Canners warn of possible sardine shortage in Q4

Sardines. ( Pexels)

Local canners are warning of a possible sardine shortage in the last quarter of 2022. This is because commercial fishing boats haven’t been able to catch enough of the fish before the fishing season ends in December in Zamboanga, where the bulk of the country’s sardines are caught.

Sardines. ( Pexels)

“What I am clarifying here is that we are not claiming that there is a shortage now, [but] that there will be a shortage if this is not addressed,” said Francisco Buencamino, Executive Director of the Canned Sardines Association of the Philippines (CSAP).

He explained that in the sardine industry, commercial fishers are only allowed to catch the needed  216,000 metric tons of fish for nine months out of the year, with the closed fishing season imposed so that the sardines have time to spawn. The fish caught in those nine months (March 1 to Oct 31) are expected to supply the whole 12 months of the year.

Because of this, “we hope that the Department of Trade and Industry (DTI) understands that when they investigate our warehouses, we are not hoarding just because we store a huge inventory. They say we’re hoarding. No. are preparing for the closed fishing season,” Bunecamino explained in Taglish.

The cause of the (probable) shortage

Buencamino went on to explain that the projected shortage stems from reports from their supplier fishing boats that, “they’re only catching about 40% of what they used to catch, and of late, only 20% of what they traditionally catch at this time of the year. So the supply of sardines is dwindling,” which led to the group’s issuing of the alert that there might not be enough sardines by December, “which is the peak season of most food commodities demand.”

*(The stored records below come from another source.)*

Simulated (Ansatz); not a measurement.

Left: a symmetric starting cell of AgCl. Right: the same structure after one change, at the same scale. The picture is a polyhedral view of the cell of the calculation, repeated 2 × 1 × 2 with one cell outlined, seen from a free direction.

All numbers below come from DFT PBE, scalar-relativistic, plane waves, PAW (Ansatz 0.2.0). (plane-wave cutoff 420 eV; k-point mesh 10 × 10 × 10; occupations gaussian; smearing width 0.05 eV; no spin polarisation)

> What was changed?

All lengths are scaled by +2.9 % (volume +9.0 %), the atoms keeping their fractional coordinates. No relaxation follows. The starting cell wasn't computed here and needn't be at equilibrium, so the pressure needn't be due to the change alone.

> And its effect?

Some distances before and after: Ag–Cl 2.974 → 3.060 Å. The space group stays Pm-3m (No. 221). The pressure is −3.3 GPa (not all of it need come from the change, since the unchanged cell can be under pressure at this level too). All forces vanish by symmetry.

How much is needed before the fishing season ends? “We need 72,000 MT to be caught before the closure of the fishing season on November 30. 72 million kilos of tamban (sardines).”

Buencamino emphasizes that this is not a declaration of a current shortage. He also addresses the claim of some municipal fisher groups that refute his assertions by saying there are a lot of fish in municipal waters.

“There is a delineation of the fishing zone for municipal fishermen and a fishing zone for commercial fishing. Zero to 15 kilometers [from the shoreline] is considered as municipal waters, and 15 kilometers upwards, the farther away from shoreline becomes commercial waters. Sardines are a highly migratory species… They will go where the food is. Plankton drifts towards the shoreline, so where will the fish go? Where their food is, and that’s towards the shoreline. If it’s past 15 kilometers, it’s considered municipal waters. Commercial fishing is [not] allowed in municipal waters. That is the rule.”

He further clarified that there are cases where the Local Government Unit (LGU) can allow commercial fishers to ply up to 10.1 kilometers from the shoreline, and allowing this at this time will be a big help in preventing a sardine shortage later in the year. “Out of about 15 brands, only about four brands have their own fishing [vessels]. The other 10 have to buy from suppliers, whether it is local, commercial, municipal, or even imported. There are two brands that only use foreign sardines.”

The proposed solution

Buencamino has met with BFAR about CSAP’s proposed solution to this problem. “The solution that I offered is this: what if I convinced the canneries to buy from the municipal fishermen?”

He explained that sardines aren’t usually caught for the wet market because it is “a bony, scaly, and very small fish that does not really have a good retail market demand,” so it would benefit both sardine canners and municipal fishermen if the fish were sold to those that need it. “There is now a solution that we are offering to the municipal fishermen. Sell to us given our technical specifications of what is acceptable to us: it has to be fresh, in its natural form, and [given to us] within so many days of catching…”

He added that the canneries are willing to “buy at a percentage higher than what they can sell at the wet markets” and that if the fishers can meet the specifications, each cannery is willing to buy 500 tubs. “We can also issue a PO for that, given a certain price and our technical description.”

Bunecamino reported that BFAR has been receptive to this suggestion and hopes that all organizations involved (the canneries, municipal fishers, commercial fishers, and BFAR) will be able to resolve the shortage within the month.

“I’m very pleased to announce to you that there are already ongoing talks of getting together the municipal fishermen and the commercial fishing,” he said.

When asked what the canneries would do if they don’t get the amount of fish needed before the fishing season ends in 2022, Bunecamino answered with only one word: “Import.”

They hope it doesn’t have to come to that.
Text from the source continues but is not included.